The term "
Intelligence Crisis" says it all really, doesn't it? Not just the "mistakes" about WMDs, or the failure to stop 9/11, or the failure to catch Bin Laden, or to understand the resistance in Iraq and Afghanistan, but the whole sorry show for the past eight years. And not just from our leaders, either... Know what I'm talking about?
This individual's conflict of belief versus reality seems typical of the US public as a whole:
"When we invaded... I thought the U.S. presence was preventing a full-scale meltdown," Rossmiller writes. "I knew our presence had created many of the problems that existed, but I thought coalition troops were the dam preventing a flood of sectarian violence and terrorist encampment. [My experiences] furthered my realization that the U.S. occupation was, long-term, actually making the country less stable. We were arming multiple sides of an incipient civil war, playing whack-a-mole with insurgents, and destroying our moral standing and strategic interests in a vital region. The idea that the most politically and militarily powerful nation in the world could be doing more harm than good was difficult to swallow, but it was something I had to consider."
Of course, it all started with the "faith-based Presidency" of George W. Bush:
''I don't know why you're talking about Sweden,'' Bush said. ''They're the neutral one. They don't have an army.''
Lantos paused, a little shocked, and offered a gentlemanly reply: ''Mr. President, you may have thought that I said Switzerland. They're the ones that are historically neutral, without an army.'' Then Lantos mentioned, in a gracious aside, that the Swiss do have a tough national guard to protect the country in the event of invasion.

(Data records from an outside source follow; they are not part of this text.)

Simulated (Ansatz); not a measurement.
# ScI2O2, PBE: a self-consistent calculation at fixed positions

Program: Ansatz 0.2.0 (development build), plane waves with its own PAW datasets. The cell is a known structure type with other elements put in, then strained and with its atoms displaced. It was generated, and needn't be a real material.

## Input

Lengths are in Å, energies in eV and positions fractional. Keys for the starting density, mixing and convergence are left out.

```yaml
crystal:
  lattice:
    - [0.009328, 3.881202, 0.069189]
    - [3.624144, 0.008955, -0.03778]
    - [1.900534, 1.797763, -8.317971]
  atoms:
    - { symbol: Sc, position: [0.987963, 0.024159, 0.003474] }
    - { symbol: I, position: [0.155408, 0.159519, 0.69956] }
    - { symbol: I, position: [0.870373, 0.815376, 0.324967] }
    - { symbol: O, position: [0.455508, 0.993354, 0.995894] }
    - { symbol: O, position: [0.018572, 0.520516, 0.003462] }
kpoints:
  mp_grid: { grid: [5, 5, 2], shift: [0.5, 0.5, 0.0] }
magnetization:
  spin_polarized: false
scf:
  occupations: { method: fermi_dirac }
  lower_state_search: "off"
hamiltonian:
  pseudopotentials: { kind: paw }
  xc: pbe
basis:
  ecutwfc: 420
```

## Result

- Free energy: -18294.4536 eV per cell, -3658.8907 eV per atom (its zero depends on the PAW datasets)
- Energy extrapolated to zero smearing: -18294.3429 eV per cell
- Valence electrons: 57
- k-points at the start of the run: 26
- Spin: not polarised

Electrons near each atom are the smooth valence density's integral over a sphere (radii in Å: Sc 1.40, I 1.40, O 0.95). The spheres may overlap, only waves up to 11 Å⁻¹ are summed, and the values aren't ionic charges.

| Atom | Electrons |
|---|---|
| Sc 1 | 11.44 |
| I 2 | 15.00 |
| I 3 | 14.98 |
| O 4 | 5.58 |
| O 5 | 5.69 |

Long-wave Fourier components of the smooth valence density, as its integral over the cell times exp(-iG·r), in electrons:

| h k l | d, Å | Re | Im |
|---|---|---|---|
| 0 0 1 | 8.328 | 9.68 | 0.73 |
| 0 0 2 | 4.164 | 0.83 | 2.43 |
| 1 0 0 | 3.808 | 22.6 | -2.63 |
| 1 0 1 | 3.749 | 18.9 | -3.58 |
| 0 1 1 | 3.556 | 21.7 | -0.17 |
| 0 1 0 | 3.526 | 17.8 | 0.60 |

Bush held to his view. ''No, no, it's Sweden that has no army.''
The room went silent, until someone changed the subject
That's from the
2004 NYT article by Ron Suskind which included this now-infamous neocon quote:
The aide said that guys like me were ''in what we call the reality-based community,'' which he defined as people who ''believe that solutions emerge from your judicious study of discernible reality.'' I nodded and murmured something about enlightenment principles and empiricism. He cut me off. ''That's not the way the world really works anymore,'' he continued. ''We're an empire now, and when we act, we create our own reality. And while you're studying that reality -- judiciously, as you will -- we'll act again, creating other new realities, which you can study too, and that's how things will sort out. We're history's actors . . . and you, all of you, will be left to just study what we do.''
There's an important part of that quote which is always overlooked. Consider this bit in isolation:
"And while you're studying that reality... we'll act again..."
To my mind, this has been the secret of Bush's success. And I think it was a deliberate part of the plan all along.
The pace of action has been relentless, as five long years of anti-Bush blogging right here will attest. Every time the public becomes outraged by one example of corruption, authoritarianism, cronyism, or whatever, it is quickly eclipsed by another example, and then another, and another... So we never get any resolution or accountability on
any of them.
Has anyone else noticed this?
Karl Rove and Dick Cheney are very aggressive bastards, and they firmly believe that the best form of defence is attack. You have to say, it has worked well for them (especially with a compliant Congress to cover their backs). A less aggressive administration would have had to deal with a smaller number of longer-running scandals, with potentially more serious consequences (e.g. Watergate or Monica Lewinsky).
Back to that Suskind article:
Bush, clearly, is one of history's great confidence men. That is not meant in the huckster's sense, though many critics claim that on the war in Iraq, the economy and a few other matters he has engaged in some manner of bait-and-switch. No, I mean it in the sense that he's a believer in the power of confidence. At a time when constituents are uneasy and enemies are probing for weaknesses, he clearly feels that unflinching confidence has an almost mystical power. It can all but create reality.
Or, if you are really stupid, or overly proud, it can just blind you to reality, until reality comes crashing down on your head.
For a man like Bush, born into wealth and privilege, such overweening confidence comes naturally. As many observers have noted, Dubya has never been held accountable for any of his many mistakes in life. Bush now seems determined to go to his grave without ever admitting his failures: "History will be my judge," he says.
But it's not just Bush who is guilty of such willful, over-confident ignorance. The citizens of the USA, arguably the wealthiest and most privileged people on the planet, have likewise preferred to trust emotion over logic, and faith over intelligence.
And that, it seems to me, has been Bush's journey - and the USA's journey - over these past eight years. The slow and painful dawning of the realisation that reality actually does matter. Because in the long run,
that's why we are here.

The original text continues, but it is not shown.